On a Family of Integrals that extend the Askey-Wilson Integral

TL;DR

This paper introduces a family of integrals extending the Askey-Wilson integral, characterizing them via $q$-difference equations and expressing their evaluations through hypergeometric functions and Jackson integrals.

Contribution

It generalizes the Askey-Wilson integral to higher N, providing new $q$-difference equations and explicit evaluation formulas.

Findings

Integrals are characterized by $(N-1)$-th order linear $q$-difference equations.

Explicit evaluation as finite sums of Jackson integrals or hypergeometric functions.

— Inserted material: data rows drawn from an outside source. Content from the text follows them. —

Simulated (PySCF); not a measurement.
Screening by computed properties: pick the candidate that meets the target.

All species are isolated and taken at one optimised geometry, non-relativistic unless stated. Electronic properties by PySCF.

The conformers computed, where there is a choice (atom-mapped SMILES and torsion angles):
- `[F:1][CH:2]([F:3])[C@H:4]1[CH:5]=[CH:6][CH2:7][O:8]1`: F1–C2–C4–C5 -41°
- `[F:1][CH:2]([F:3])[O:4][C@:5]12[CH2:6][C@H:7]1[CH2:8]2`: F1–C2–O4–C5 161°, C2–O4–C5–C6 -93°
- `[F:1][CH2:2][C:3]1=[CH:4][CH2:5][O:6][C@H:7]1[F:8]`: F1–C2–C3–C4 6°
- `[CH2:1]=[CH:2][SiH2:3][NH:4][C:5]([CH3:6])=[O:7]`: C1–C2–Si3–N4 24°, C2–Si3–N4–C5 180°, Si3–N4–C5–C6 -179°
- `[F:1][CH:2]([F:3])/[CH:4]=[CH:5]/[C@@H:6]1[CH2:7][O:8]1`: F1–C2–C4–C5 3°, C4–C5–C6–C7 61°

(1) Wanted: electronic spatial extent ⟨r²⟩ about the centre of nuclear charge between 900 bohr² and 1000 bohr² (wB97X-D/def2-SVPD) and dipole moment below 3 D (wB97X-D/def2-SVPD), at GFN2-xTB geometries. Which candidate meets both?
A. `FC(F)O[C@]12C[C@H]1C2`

Extension of the Askey-Wilson integral family to arbitrary N.

Abstract

We study a family of integrals parameterised by $ N = 2,3,\dots $ generalising the Askey-Wilson integral $ N=2 $ which has arisen in the theory of $q$-analogs of monodromy preserving deformations of linear differential systems and in theory of the Baxter $Q$ operator for the $ XXZ $ open quantum spin chain. These integrals are particular examples of moments defined by weights generalising the Askey-Wilson weight and we show the integrals are characterised by various $ (N-1) $-th order linear $q$-difference equations which we construct. In addition we demonstrate that these integrals can be evaluated as a finite sum of $ (N-1) $ $ BC_{1} $-type Jackson integrals or $ {}_{2N+2}\varphi_{2N+1} $ basic hypergeometric functions.